LSU Baseball
By Hunt Palmer
Baseball presents more opportunity for slumping players. It’s part of the charm of the sport.
The frequency of games means an 0-for-4 hitter can usually get in the box the next day to atone for it. For starting pitchers in the college game, the wait is a week. Following his rough outing at Vanderbilt, Casan Evans had a bad taste in his mouth for the last five days.
“Last week, personally, I was embarrassed by my performance, just the way I played,” Evans said. “Sometimes it’s just baseball. It’s what happens. You’ve got to forget about it and come back and play the game how it’s supposed to be played.”
Evans used the week to improve and delivered a sensational outing on Thursday night. He worked into the eighth inning and allowed just one unearned run with 15 strikeouts and a single walk. The 15 strikeouts were the most by an LSU pitcher in an SEC game since Paul Skenes at Auburn in 2023.
He struck out three Sooners in the first inning and didn’t face a three-ball count until the sixth. His second and final three-ball count came on his last hitter with two out in the eighth. A 96 mph fastball just missed the zone for a walk to end his wildly successful evening after 110 pitches.
Asked where the effort ranked in his time at Alex Box Stadium, head coach Jay Johnson reflected.
“It’s right up there,” Johnson said. “No surprise to me. He’s one of the best pitchers in the country and growing. And we haven’t lost very much when he takes the mound. It’s too bad the walk off homer last week because we haven’t lost very much when he takes the mound. He’s only going to continue to get better.”

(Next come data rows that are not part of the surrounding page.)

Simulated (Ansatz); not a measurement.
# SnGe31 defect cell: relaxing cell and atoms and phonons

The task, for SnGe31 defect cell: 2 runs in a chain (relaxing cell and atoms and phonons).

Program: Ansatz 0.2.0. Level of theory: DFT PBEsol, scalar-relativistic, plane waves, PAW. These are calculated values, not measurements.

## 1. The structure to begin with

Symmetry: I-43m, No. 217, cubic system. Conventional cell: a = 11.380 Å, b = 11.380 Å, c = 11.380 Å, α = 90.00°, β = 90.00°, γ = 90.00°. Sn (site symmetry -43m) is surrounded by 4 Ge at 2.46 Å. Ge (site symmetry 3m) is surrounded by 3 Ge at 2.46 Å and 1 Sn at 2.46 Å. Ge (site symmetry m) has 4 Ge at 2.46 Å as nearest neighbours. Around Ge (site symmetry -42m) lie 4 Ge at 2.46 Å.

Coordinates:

That progression is vital to LSU’s season moving forward. That was obvious to Johnson who is clearly leaning on his coaches a little bit more during LSU’s three-week swoon.
“I’m just asking everybody around here to step up their game,” Johnson said. “It’s great when you’re putting up national championships, and everybody thinks you’re the greatest. The players actually need us the most right now. I have the best pitching coach or one of the most successful pitching coaches of the modern era. I have a great analytics guy. But we need to get better.”
If Evans’s start is any indication, improvement is coming.
The sophomore starter is a position player by nature. He was a star high school shortstop and an exceptional athlete. His delivery is tight and quick. A week ago in Nashville, Evans was out of rhythm. He walked five and hit another in three innings as Vanderbilt racked up six runs, the most a team has scored on Evans in his college career.
This week the rhythm was there from the start.
“Last week it was just slow on the mound, slow tempo,” Evans said. “This week we were going to speed it up like I had been doing before. I really think that was the reason last week did not go the way I wanted. Today we were speeding up the tempo. I wanted the ball back right after I struck somebody out. Just got myself in the right headspace and went after the next batter.”
The effort also took Johnson back, this time out of Alex Box Stadium and to Omaha for one of the best pitching duels in college baseball history.
“It just felt like it was 0-2 to everybody,” Johnson said. “He did that a different way, and I don’t know how you get on a guy like that when they’re landing four pitches for strikes and coming at you. It reminded me of (Wake Forest’s) Rhett Lowder a lot. We faced him in Omaha. He was beating them in the strike zone, and there wasn’t much they could do with it.”